Harold’s Corollary to Knuth’s Law

Lately I’ve found myself arguing about the proper design of unit tests. On my side I’m claiming:

  1. Unit tests should only touch the public API.
  2. Code coverage should be as near 100% as possible.
  3. It’s better to test the real thing than mock objects.

The goal is to make sure that the tests are as close to actual usage as possible. This means that problems are more likely to be detected and false positives are less likely. Furthermore, the discipline of testing through the public API when attempting to achieve 100% code coverage tends to reveal a lot about how the code really works. It routinely highlights dead code that can be eliminated. It reveal paths of optimization. It teaches me things about my own code I didn’t know. It shows patterns in the entire system that makes up my product.

By contrast some programmers advocate that tests should be method-limited. Each test should call the method as directly as possible, perhaps even making it public or non-private and violating encapsulation to enable this. Any external resources that are necessary to run the method such as databases or web servers should be mocked out. At the extreme, even other classes a test touches should be replaced by mock implementations.

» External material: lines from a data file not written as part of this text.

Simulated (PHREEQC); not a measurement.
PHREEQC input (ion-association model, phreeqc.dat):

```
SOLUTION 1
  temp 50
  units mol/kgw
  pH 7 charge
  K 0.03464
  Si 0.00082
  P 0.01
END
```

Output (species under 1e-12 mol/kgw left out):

This approach may sometimes let the tests be written faster; but not always. There’s a non-trivial cost to designing mock objects to replace the real thing; and sometimes that takes longer. This approach will still tend to find most bugs in the method being tested. However it stops there. It will not find code in the method that should be eliminated because it’s unreachable from the public API. Thus code tested with this approach is likely to be larger, more complex, and slower since it has to handle conditions that can’t happen through the public API. More importantly, such a test starts and stops with that one method. It reveals nothing about the interaction of the different parts of the system. It teaches nothing about how the code really operates in the more complex environment of the full system. It misses bugs that can emerge out of the mixture of multiple different methods and classes even when each method is behaving correctly in isolation according to its spec. That is, it often fails to find flaws in the specifications of the individual methods. Why then are so many programmers so adamant about breaking access protection and every other rule of good design as soon as they start testing?

Would you believe performance?

For instance consider this proposal from Michael Feathers:

A test is not a unit test if:

  • It talks to the database
  • It communicates across the network
  • It touches the file system
  • It can’t run at the same time as any of your other unit tests
  • You have to do special things to your environment (such as editing
    config files) to run it.

Tests that do these things aren’t bad. Often they are worth writing, and they can be written in a unit test harness. However, it is important to be able to separate them from true unit tests so that we can keep a set of tests that we can run fast whenever we make our changes.

More than 30 years ago Donald Knuth first published what would come to be called Knuth’s law: “premature optimization is the root of all evil in programming.” (Knuth, Donald. Structured Programming with go to Statements, ACM Journal Computing Surveys, Vol 6, No. 4, Dec. 1974. p.268.) But some developers still haven’t gotten the message.

Are there some tests that are so slow they contribute to not running the test suite? Yes. We’ve all seen them, but there’s no way to tell which tests they are in advance. In my test suite for XOM, I have numerous tests that communicate across the network, touch the filesystem, and access third party libraries. However, almost all these tests run like a bat out of hell, and take no noticeable time. The slowest test in the suite? It’s one that operates completely in memory on byte array streams with no network access, does not touch the file system, uses no APIs beyond what’s in Java 1.2 and XOM itself, and there’s no database anywhere in sight. I do omit that test from my standard suite because it takes too long to run. I’ll run it explicitly once or twice before releasing a new version, but not every time I make a change.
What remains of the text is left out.